Lancelot Andrewes was born at Allhallows, Barking, in 1555. He was an excellent scholar at Merchant Tailor’s School, and gained a fellowship at Pembroke College, Cambridge. When Jesus College, Oxford, was founded, young Andrewes was invited to be one of its foundation fellows, and in 1580 he took holy orders. He was a great favorite with Queen Elizabeth, who appointed him one of her chaplains and Dean of Westminster.
At the accession of James I, Andrewes rose higher still in Court favor, and was made Bishop of Chichester in 1605, and had promotions showered upon him. Andrewes became successively Bishop of Ely and of Winchester. He headed the list of authorised translators of the Bible in 1611. Fuller tells us that James I had so great an awe and veneration of Andrewes that, in the bishop’s presence, he refrained from that uncouth and unsavoury jesting in which he was accustomed to indulge at other times.

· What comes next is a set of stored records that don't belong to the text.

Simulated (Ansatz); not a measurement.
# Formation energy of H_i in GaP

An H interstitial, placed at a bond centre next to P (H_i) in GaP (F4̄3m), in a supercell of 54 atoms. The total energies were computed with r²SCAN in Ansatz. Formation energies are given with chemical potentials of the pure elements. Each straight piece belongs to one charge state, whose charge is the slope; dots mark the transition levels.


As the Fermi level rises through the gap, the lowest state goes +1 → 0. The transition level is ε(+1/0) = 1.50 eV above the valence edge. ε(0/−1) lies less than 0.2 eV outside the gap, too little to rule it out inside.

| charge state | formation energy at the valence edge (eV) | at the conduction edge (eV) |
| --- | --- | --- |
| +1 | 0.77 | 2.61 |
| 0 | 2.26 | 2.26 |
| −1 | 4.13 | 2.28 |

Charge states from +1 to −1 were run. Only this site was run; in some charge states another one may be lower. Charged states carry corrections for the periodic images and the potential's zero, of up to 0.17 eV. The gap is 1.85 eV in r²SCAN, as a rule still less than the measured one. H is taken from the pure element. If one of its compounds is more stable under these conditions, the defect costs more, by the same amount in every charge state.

This admirable prelate, “an infinite treasure, an amazing oracle,” died at Winchester House, Southwark, on September 25, 1626. His English Sermons, at the particular desire of Charles I, were collected by Laud and Buckeridge, and ninety-six of them were published in 1628. In his lifetime there had only appeared a little volume of sermons on the Lord’s Prayer, entitled Scala Cæli, in 1611.